The thing with hearing your own words quoted back to you is it’s really hard to argue against your own brilliant thoughts!
So Gorman says, yes, by all means, let’s Make America Great… for everyone.
At the same time, she recognizes that for those on the left side of the political spectrum, the words Make America Great Again have many negative connotations. So rather than use these words directly, she goes back to the words popularized by Ronald Reagan (a member of the conservative right) and quotes his words about the “city upon a hill” (admired by the world over).
What incredible emotional intelligence to recognize her two extremely disparate audiences and try to weave together a message that lands just right.
I love how Gorman ends her poem.
“For there is always light, if only we’re brave enough to see it…”
Yes, there is hope for a better future, but we have to have the courage to notice it.
“…if only we’re brave enough to be it.”
And rather than blame others for the darkness, she argues we need to be brave enough to be the better future we seek.
I see this as yet another sales message to shift from putting our energy into blaming one another for what’s wrong with the country to looking to ourselves to be a part of the better future we seek.
Don’t spend all your energy blaming your neighbor for the country’s woes. Have the courage to be a better neighbor instead.

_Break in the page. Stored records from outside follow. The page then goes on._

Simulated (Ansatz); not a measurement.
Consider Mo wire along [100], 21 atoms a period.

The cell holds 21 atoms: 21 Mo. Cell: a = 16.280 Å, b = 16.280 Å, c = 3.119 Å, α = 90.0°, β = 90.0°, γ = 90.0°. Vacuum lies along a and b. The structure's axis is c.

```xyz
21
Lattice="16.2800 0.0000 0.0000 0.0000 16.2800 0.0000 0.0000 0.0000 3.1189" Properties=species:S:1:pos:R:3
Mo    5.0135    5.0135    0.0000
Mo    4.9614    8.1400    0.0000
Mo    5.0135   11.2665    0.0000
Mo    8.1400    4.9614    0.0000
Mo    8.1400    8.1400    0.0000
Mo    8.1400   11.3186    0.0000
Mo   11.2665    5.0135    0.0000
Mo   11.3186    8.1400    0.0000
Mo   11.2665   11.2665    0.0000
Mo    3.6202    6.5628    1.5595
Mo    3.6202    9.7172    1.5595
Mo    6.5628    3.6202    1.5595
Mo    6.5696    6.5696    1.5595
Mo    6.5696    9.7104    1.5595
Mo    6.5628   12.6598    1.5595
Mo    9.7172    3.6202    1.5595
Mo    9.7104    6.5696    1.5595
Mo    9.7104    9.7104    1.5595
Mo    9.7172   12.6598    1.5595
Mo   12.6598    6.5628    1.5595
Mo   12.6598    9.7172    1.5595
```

Given the impossibly difficult task to bridge a country divided, I thought Gorman did a masterful job. Did it pull everyone in the country together? I doubt it. Did she deliver an attempt that was more graceful than 99.999% of Americans could have done? Yes, absolutely.
If you want a case study in how to sell, flex one’s gravitas, utilize intellect to tie together disparate ideas, and have the emotional intelligence to choose your words very deliberately, it’s worth studying the transcript of her poem.